So if I'm really going to make a contribution to you and your success here I don't think validating what's clearly already working for you is going to qualify like you're probably pretty sure what's working for you that would be my guess.

And that's why I gave you a tool for when things are not going well. I think that's going to help you a lot more than a two step algebra approaches is going to help especially when that two step algebra approach might not apply very broadly that can be part of the difficulty that we're going to confront in some of the next questions here when we get into the algebra.

So with all that being said if there's something that you want to remember from that I recommend you make a quick note to self here by texting or emailing yourself just pause the episode. And that way you can make a note when you're back at the desk if you're already at the desk now would be a good time to pause and make a note of anything you feel could be valuable for you in the future and put that into your flashcard set or your general notes to self said or something that you're looking at on a regular basis.

So that you're actually learning from the questions that you're doing in practice not just completing a lot of questions without learning very much that's that's a unfortunately excellent way to waste a lot of time and that's what I did back in the day and I'm really trying to save you that pain.

If you want to know about how horrible my situation and story was you can check out the video on our website it's called how to reach a dream GMAT® score and half the normal time which if some saintly person had been for me back in the day would have really helped me out so I hope I hope it helps you too.

Problem 2

Okay let's bump up the difficulty level a little bit here this is question two question says. X plus one so it's the quantity X plus one in parentheses divided by X minus one also in parentheses so it's on top of a fraction X plus one on the bottom of the fraction X minus one that whole fraction is in parentheses.

And we're taking that whole fraction to the second power okay so it's X plus one over X minus one squared that whole fraction squared okay that's the beginning of the problem is just that. There's no equal sign or anything else then the rest of the problem says if X does not equal zero and X does not equal one and if X is replaced by one divided by X everywhere in the expression above then the resulting expression is equivalent to.

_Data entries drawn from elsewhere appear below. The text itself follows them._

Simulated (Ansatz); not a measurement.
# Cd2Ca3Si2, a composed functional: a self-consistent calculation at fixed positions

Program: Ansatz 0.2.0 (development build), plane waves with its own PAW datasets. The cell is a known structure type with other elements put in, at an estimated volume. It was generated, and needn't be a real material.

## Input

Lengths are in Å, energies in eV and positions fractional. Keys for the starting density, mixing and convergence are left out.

Blank and then they give us five different answer options that could be equivalent okay let me read that again because perhaps obviously a little bit more complicated than the previous one. So we've got the fraction X plus one over X minus one the numerator is X plus one the denominator is X minus one that entire fraction is squared. Text on the question says if X does not equal zero and X does not equal one and if X is replaced by one divided by X so the fraction one over X goes in for.

X everywhere in the expression above then the resulting expression is equivalent to blank option A is a fraction numerator the fraction is X plus one denominator the fraction is X minus one that whole fraction squared so it's literally identical to the given expression above that's option A option B is the fraction X minus one in the numerator divided by X plus one in the denominator that whole fraction squared.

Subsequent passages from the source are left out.